This study investigates the sociolinguistic profiling of the use of abusive language in Nigeria. Its primary focus is on the print media perspective. The main objective for embarking on this study is to explore the level of prominence in the use of abusive language in four different national daily newspapers namely: The Nation, Daily Sun, Daily Trust and Guardian Newspapers. The research design used in this study is content analysis.

The population of the study consists of all online newspaper readers which is estimated at 864,000. This population was distributed among the selected newspapers in percentages and frequencies of readers. The theories used are ethnography of speaking ( Hymes 1972) and politeness theory known as Face Threatening Act’s of Brown and Levinson (1987). The method of data collection is primary source data collection based on issues sampled in online newspapers.

The comments of some online readers of the newspapers mentioned above were gathered, and later grouped according to how related they were to the contexts, which are: corruption and insecurity in Nigeria. From the content analysis of the online readers’ comments, this study reveals that when most individuals are confronted by unfavorable and unpleasant situations, they resort to abusive language as an escape or reprisal routes.

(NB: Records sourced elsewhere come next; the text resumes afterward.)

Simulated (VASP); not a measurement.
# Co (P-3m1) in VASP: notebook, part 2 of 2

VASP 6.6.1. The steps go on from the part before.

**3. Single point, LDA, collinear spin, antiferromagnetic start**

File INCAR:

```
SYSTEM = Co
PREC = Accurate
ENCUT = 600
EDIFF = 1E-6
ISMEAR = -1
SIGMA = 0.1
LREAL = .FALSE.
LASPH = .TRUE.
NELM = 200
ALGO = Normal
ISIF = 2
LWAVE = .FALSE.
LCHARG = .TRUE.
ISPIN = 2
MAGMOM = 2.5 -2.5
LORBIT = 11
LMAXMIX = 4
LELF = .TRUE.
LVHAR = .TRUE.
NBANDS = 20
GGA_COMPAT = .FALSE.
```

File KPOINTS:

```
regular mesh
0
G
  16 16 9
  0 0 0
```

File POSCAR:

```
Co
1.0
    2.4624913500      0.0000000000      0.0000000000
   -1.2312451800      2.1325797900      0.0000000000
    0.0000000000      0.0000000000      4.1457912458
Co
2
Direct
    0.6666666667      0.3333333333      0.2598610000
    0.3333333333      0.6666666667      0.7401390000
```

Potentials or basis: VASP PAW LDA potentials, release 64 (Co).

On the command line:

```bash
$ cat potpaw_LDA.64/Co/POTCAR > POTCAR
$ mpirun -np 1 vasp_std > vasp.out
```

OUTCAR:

It is also observed that every utterance carries with it the potential positive or negative threat to the speaker’s /hearer’s face. Based on  these findings, this study recommends that the media should be used as tools for educating readers on better ways of approaching issues of public interests and that it is better to make use of constructive criticisms aimed at correcting wrongs, rather than words that aim at destroying others’ reputation.

INTRODUCTION

The world cannot do without language because language is an indispensable tool through which human beings share their opinions and ideas. Language, as a tool of communication is used to convey intended meaning. According to Agbedo (2009), language is the pivot on which all human activities ranging from the most prosaic to the most profound revolve.

It provides the unique medium through which the belief system, world view, moral values, and virtually all the basic ingredients of any given society, are passed on from generation to generation. Amadi, Anyanwu and Izuagba (2001) describe language simply as a complex and arbitrary system of vocal sounds used by man for communication in a given community.

Hence, De Saussure, in Hartzaler (1965) notes that communication is the essential thread that runs through all the activities of human beings. For him, language is a natural ability; it is common to every normal human being. In other words, all normal human beings are naturally disposed to the use of language for the purpose of communication.

In the light of the foregoing, language cannot be used in isolation. It is always within a community that language has meaning. Thus, language is affected by the norms and values of the members of the community where it is used. This means, therefore, that the cultural background of a society determines how words are used in order not to deviate from the societal beliefs.

REFERENCES

Agbedo, C.U. (2003). General linguistics: An introductory reader. Nsukka: ACE Resource Konsult.

Agbedo, C.U. (2009). Language and mind: New direction in psycholinguistics. Nsukka: ACE Resources Konsult.

Agbedo, C.U. (2007). Functionalist approach to language teaching: The role of sociolinguistics. In B.N. Anasiudu, G.I. Nwaozuzu & C.N.Okebalama. (Eds). Language and Literature in a Developing Country (pp. 341-351).Onitsha: Africana Publishers.

Amadi, R. Anyanwu, S. & Izuagba, A. (2001). Language Education: Issues and insights.Owerri: Barlos Publishers Limited.

Ambuyo, Indede & Karanja (2011). Face threatening acts and standing orders: “politeness” or “politics” in the question time discussion of the Kenya Parliament. International Journal of Humanities and Social Science vol. 1 No. 9 (Special issue- July 2011)

Anagbogu, P.N., Mbah, B.M. & Eme, C.A. (2010). Introduction to linguistics. Awka: Amaka Dreams.

CSN Team.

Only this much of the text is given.